I'm interested in making a distributed dask array out of a bunch of netcdf files I have lying around. I started down the path outlined in "Distributed Dask arrays" but have gotten a little caught up by the deprecation of 'distributed.collections'
What is the best way to create a distributed dask array now? I have my dask-scheduler and dask-worker tasks running. And I can successfully execute the following:
from distributed import Client, progress
client = Client('scheduler-address:8786')
futures = client.map(load_netcdf, filenames)
progress(futures)
What next?
First, if you have many NetCDF files, then you should take a long look at the XArray package, which wraps Dask.array and manages all of the NetCDF metadata conventions.
http://xarray.pydata.org/en/stable/
In particular I think that you want the open_mfdataset function.

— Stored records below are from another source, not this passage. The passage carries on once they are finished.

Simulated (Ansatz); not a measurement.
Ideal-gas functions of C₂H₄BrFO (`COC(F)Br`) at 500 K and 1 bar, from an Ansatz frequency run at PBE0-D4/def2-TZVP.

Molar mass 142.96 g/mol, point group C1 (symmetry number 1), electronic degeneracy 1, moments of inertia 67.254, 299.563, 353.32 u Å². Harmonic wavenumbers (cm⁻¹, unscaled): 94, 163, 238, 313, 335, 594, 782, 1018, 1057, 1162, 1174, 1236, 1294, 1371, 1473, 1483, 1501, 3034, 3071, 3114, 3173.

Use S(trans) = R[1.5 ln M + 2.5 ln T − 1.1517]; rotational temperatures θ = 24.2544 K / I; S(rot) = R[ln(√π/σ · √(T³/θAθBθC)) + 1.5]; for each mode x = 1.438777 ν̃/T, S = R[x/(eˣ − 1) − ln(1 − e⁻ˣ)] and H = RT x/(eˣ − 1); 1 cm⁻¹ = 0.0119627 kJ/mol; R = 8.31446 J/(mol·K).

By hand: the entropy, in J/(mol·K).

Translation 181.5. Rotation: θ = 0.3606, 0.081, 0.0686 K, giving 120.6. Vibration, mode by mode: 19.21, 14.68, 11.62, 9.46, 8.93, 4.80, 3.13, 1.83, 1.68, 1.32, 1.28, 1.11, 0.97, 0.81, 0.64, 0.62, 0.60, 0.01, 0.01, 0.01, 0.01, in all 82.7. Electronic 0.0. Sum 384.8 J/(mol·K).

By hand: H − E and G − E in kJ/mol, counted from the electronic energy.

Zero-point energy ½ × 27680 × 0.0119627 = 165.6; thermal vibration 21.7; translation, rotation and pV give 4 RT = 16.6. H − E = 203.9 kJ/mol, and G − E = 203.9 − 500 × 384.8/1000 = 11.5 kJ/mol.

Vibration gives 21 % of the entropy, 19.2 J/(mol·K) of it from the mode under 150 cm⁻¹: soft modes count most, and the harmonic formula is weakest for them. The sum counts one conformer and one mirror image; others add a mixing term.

If you want to build a dask.array by hand using techniques in that blogpost then you should use the dask.delayed interface and the da.from_delayed function.
http://dask.pydata.org/en/latest/array-creation.html#using-dask-delayed
If you want to use Futures as in that blogpost that's fine, da.from_delayed
will accept Futures in place of delayed values.
array_chunks = [da.from_delayed(future, shape=..., dtype=...)
for future in futures]
array = da.concatenate(array_chunks, axis=0)